How to ensure your digital video marketing is successful (1)

June 14, 2017

Via: itCurated

The online experience is all about speed and multi-source information: people open one page, then another, read a sentence here and a title there. Lots of data bits compete for our attention in the same time span, and which one will prevail is a seconds’ decision. What determines the attention to focus on a certain piece of information rather than on another? This equation is infinitely refined: by age, by moment of the day, by education, profession, season or initial search goal. Nevertheless, we are all aware of the digital overload phenomena: however focused one might be, distractions always appear and even if they are not trivial (finding out a bit more on each subject is just a click away online), they still lead people in unpredictable Internet loops. It’s in our nature to be curious. That being said, as a marketer, one will always rather be the distraction rather than the thing people are distracted away from. Digital video marketing enters – as an intense visual experience appealing to human curiosity and visual aesthetics sense.

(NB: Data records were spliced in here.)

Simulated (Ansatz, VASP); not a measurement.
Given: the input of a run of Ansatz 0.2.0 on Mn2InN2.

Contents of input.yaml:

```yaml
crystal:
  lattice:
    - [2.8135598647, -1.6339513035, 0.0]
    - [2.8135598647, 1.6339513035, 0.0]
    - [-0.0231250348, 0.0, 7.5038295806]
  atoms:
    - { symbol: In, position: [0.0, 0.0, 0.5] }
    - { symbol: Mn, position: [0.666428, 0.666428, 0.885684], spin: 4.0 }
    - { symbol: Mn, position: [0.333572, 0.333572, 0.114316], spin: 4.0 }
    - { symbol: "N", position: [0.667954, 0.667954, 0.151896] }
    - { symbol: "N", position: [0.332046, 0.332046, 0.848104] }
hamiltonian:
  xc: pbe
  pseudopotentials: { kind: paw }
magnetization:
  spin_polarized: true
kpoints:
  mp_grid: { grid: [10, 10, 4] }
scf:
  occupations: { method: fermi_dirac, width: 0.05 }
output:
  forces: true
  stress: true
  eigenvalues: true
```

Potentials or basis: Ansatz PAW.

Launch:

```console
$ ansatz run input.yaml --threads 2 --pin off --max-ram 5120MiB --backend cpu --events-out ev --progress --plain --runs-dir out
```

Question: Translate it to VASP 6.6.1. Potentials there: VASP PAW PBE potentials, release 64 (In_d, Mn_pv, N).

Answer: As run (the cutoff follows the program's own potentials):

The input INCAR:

Digital video marketing parameters

We will not consider here the experience of watching full-length feature online movies. Instead, the experience we approach is the one each and every one encounters daily, if not hourly, in the online environment: short(er) video materials on webpages or via social media channels, brands, pages or contacts suggest countless videos.

  1. The written video headline

This element is the first most likely to appeal to the viewer’s attention. Acting as the video’s “hook”, that small piece of information should be able to entice and summarize the video content while leaving enough undisclosed information to motivate watching the visual material.

  1. The video (inter)mediator

Each one of us has trusted sources, and business communities have validated opinion leaders and influencers. Once such a “trust point” endorses the video material, it is far more likely for the viewer to find time and availability to watch it.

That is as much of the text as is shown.